It’s a common misconception on the left and on the right that Congressman Paul Ryan, architect of the GOP’s de facto budget and entry on every pundit’s vice-presidential short list, is a devotee of Ayn Rand and her philosophy of “objectivism.”
Were this true, it would be deeply unsettling, given that Rand’s philosophy (such as it is) is desperately wicked. As Whittaker Chambers wrote in National Review in 1957, “From almost any page of [Rand's novel] Atlas Shrugged, a voice can be heard, from painful necessity, commanding: ‘To a gas chamber — go!’” Rand’s ultimate hatred of the human race should have no place in the governance of the nation.

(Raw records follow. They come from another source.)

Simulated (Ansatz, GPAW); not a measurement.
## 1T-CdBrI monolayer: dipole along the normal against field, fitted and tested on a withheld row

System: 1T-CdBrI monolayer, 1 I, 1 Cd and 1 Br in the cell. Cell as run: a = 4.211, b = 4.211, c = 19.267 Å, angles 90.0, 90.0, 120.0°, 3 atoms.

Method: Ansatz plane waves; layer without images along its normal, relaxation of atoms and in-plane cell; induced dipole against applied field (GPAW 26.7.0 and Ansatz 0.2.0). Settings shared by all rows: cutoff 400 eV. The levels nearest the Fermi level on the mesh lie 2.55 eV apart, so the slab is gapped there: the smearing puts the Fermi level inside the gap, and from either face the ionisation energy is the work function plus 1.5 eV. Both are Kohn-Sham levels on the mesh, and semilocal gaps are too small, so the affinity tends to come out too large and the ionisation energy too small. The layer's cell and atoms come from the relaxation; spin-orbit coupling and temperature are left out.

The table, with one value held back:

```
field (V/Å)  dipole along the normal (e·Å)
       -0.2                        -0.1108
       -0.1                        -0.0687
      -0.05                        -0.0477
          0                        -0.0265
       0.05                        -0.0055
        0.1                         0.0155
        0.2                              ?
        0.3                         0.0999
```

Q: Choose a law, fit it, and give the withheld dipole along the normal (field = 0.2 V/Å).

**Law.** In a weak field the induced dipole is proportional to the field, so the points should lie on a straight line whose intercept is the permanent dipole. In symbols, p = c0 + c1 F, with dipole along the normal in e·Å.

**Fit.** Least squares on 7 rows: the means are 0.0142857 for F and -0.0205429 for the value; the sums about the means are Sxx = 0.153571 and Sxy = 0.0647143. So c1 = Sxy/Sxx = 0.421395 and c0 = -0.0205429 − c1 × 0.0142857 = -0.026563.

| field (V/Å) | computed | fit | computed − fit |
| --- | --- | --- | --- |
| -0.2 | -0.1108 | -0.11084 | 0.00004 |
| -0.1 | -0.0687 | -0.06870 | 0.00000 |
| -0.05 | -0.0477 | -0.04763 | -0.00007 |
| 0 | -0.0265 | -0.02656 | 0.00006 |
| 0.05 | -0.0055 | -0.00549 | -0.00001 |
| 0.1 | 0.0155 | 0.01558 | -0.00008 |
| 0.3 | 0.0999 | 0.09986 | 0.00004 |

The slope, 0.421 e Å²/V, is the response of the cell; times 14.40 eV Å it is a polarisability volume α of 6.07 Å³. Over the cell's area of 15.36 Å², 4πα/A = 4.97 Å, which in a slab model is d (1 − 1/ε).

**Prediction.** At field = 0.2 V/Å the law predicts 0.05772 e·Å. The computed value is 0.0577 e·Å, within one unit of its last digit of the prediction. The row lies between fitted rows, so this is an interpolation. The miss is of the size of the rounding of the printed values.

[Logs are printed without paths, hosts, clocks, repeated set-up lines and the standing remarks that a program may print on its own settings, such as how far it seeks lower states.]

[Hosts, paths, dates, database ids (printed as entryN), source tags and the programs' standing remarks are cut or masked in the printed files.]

But it’s not true that Ryan follows Rand. National Review Online reports on a conversation with Rep. Paul Ryan, in which he disowns her (having never really owned her) and speaks of his devotion to Thomas Aquinas:
“I, like millions of young people in America, read Rand’s novels when I was young. I enjoyed them,” Ryan says. “They spurred an interest in economics, in the Chicago School and Milton Friedman,” a subject he eventually studied as an undergraduate at Miami University in Ohio. “But it’s a big stretch to suggest that a person is therefore an Objectivist.”
“I reject her philosophy,” Ryan says firmly. “It’s an atheist philosophy. It reduces human interactions down to mere contracts and it is antithetical to my worldview. If somebody is going to try to paste a person’s view on epistemology to me, then give me Thomas Aquinas,” who believed that man needs divine help in the pursuit of knowledge. “Don’t give me Ayn Rand,” he says.
The whole piece is worth reading. It’s good to know that regardless of whether one approves of Rep. Ryan’s budget or politics, there are yet a few in Washington trying to wrestle with the issues of the day appropriating substantive philosophies.











What makes the philosophy of Ayn Rand “desperately wicked”?
The atheism?
Because other than that, she only takes the ideas of Adam Smith to their logical climax.
That humans are joined to form society for
mutual safety and preservation was widely accepted in 18th C. Locke derives his philosophy by this premises.
Having read several of Rand’s works, including Atlas Shrugged and The Fountainhead, I would say that the atheism drives what is the real sticking point for Christians — an all-encompassing self-centeredness that essentially becomes the apotheosis of selfishness. Adam Smith said that we served each other best by seeking our own betterment, and thus everyone profited from the best efforts of others to serve them; Rand says other people don’t really matter as long as you yourself are served. There’s very little “mutual” about Randianism.